Let $V$ be a vector space of all complex polynomials $p$ with degree $p\leq n$. Let $T:V\rightarrow V$ be the map $T(p(x)) = p'(1)$ then I have to find the dimension of range and kernel of linear transformation $T$.
My approach Considering the usual basis of vector basis $V$ I computed matrix corresponding to linear transformation given below. Order of matrix coming out to be $(n+1)\times (n+1)$.
Its clear that rank of this matrix is $1$ and then dimension of $kernel$ is $n$.

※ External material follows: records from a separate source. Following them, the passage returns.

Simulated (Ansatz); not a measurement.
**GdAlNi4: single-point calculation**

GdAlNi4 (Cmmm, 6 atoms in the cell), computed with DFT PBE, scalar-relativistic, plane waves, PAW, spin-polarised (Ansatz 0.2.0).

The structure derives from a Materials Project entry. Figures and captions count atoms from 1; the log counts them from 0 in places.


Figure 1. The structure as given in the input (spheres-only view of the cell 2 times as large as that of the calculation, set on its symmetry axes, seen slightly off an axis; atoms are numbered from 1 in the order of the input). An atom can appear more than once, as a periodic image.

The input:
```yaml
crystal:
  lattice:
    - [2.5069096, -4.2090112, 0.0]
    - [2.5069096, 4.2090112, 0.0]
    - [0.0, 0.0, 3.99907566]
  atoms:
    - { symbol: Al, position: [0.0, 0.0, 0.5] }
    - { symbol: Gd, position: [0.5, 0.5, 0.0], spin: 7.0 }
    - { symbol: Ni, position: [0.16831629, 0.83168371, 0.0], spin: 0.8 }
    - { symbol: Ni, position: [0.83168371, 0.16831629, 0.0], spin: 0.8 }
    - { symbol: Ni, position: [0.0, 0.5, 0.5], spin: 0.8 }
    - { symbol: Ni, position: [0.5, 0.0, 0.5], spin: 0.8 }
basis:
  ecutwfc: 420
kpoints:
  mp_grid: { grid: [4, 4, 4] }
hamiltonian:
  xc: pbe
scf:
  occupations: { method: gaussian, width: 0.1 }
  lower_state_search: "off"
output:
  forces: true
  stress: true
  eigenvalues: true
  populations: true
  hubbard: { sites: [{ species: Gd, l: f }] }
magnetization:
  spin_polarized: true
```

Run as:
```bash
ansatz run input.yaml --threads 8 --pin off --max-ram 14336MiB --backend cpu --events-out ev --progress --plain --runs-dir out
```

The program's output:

My confusion Here vector space of complex polynomials are given however I have done this by taking usual basis of $V$ as 1, $x$, $x^2$.My approach is correct? Is there any other method to solve this question.
Thank you so much
\begin{pmatrix}0&1&2&~~n\\0&0&0&~~0\\0&0&0&~~0\\\vdots\\0&0&0&\cdots0\end{pmatrix}
Best Answer
$V$ is a vector space over $\color{red}{\mathbb{C}}$ and $\dim(V) =n+1$
$T\in\mathcal{L}(V) $ defined by $$T(p(x)) =p'(1) $$
Claim:
$\textrm{range}(T) =\{a_0:a_0\in\Bbb{C}\}$
$\dim(\textrm{null}(T)) =n$
Take $a_0\in\Bbb{C}$ and then define $p(x) =a_0x$
Use $\textrm{rank- nullity}$ theorem.
Alternative: $\mathcal{P}_n(\Bbb{C})=\{p(x)=a_0+a_1x+\cdots+a_nx^n :a_i\in\Bbb{C}\} $ is the set of all complex polynomials.
Then clearly $\{1, x, x^2, \cdots x^n\}$ is a basis.
One can easily find the matrix associated to the linear map.
Note: $x$ is merely a symbol.If you choose polynomial in $z$ then $\{1, z, z^2, \cdots, z^n\}$ will be a basis.If $\mathcal{P}_n(\Bbb{C})=\{p(z) =a_0+a_1z+\cdots+a_nz^n:a_i\in\Bbb{C}\}$
Then $$p\in\mathcal{P}_n(\Bbb{C})\implies p\in\textrm{span}\{1,z,z^2,\cdots,z^n\}$$ and $\{1,z,z^2,\cdots,z^n\}$ is also LI.